Microsoft delays release of key virtualization software
- 13 April, 2007 08:24
Microsoft's plan to catch up to competitors in providing virtualization has hit a snag. The company said this week it has pushed back the release of both a beta of virtualization technology for Windows Server and a service pack to its existing virtualization software.
The public beta of Windows Server virtualization, code-named Viridian, will now ship in the second half of 2007, not in the first half, according to an entry on the Windows Server Division Weblog by Mike Neil, general manager of virtualization at Microsoft.
Similarly, the final version of Virtual Server 2005 R2 Service Pack 1 also has been pushed back; it will be available in the second quarter. It was scheduled to be available by now. Customers and partners can download a release candidate of the service pack, a code-complete update to the current beta 2, later this month, Neil wrote.
Despite these delays, the next version of Windows Server, code-named Longhorn, is on track for a beta 3 before midyear and a release to manufacturing in the second half of the year as scheduled, according to Neil. And Windows Server virtualization for Longhorn will be ready to go as planned 180 days after Longhorn's release.
Virtualization refers to techniques that create different, virtual versions of operating systems, servers and storage devices. The technology allows IT customers to run multiple versions of an OS on one server by running the OSes in virtual machines, a move that can be ultimately more cost-effective for data centers.
Microsoft has been working for several years to ramp up its plan to provide virtualization, which has become a key driver of new business models and computing scenarios in data centers. As part of its strategy to meet customer demands, the company in the past 18 months has changed its virtualization licensing for Windows Server System to make it more cost effective for customers, and began releasing Virtual Server 2005 for free, since eventually the technology in that product will be built directly into Windows Server.
Neil cited the need to meet goals for performance and scalability as reasons for the delay in Windows Server virtualization's release.

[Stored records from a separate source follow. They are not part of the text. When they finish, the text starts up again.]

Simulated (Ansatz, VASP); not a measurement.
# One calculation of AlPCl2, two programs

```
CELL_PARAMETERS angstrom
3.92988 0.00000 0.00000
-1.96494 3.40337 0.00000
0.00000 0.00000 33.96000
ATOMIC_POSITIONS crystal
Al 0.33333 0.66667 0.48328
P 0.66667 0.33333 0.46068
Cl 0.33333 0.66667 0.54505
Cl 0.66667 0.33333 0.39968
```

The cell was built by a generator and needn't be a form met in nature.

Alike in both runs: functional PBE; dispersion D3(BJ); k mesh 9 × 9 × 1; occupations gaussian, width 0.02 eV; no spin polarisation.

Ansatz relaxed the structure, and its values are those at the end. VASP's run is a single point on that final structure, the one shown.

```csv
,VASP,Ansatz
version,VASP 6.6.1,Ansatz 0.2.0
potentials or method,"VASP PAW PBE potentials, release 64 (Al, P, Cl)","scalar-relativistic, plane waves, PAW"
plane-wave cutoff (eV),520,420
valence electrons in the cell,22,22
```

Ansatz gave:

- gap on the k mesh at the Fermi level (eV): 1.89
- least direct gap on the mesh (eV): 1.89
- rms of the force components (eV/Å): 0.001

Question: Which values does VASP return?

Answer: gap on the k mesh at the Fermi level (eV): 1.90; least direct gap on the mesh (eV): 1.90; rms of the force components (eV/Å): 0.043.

"We still have some work to do to have the beta meet the 'scale up' bar we have set [for Windows Server virtualization]," he wrote. "Also, we're tuning Windows Server virtualization to run demanding enterprise IT workloads, even I/O intensive workloads, so performance is very important and we still have some work to do here."
Windows Server virtualization will add important hypervisor technology to Longhorn. Hypervisor technology enables different OSes -- such as Linux and Windows -- to run on the same processor, allowing customers to get more mileage out of hardware running in their networks.
Virtual Server 2005 R2 SP1 is being delayed to allow additional time to test the new OSes that the software will support -- SUSE Linux Enterprise Server 10, Solaris 10 and a test version of Longhorn that recently was released, according to Neil's blog entry.
SP1 of Virtual Server 2005 R2 includes support for Advanced Micro Devices Inc.'s virtualization technology, as well as new integration between Virtual Server and Microsoft Active Directory.
The software also includes what is called a Volume Shadow Service, which improves the server backup process, and offline virtual hard disk (VHD) mounting, which enables customers to view and manipulate files in a VHD without having to start a virtual machine.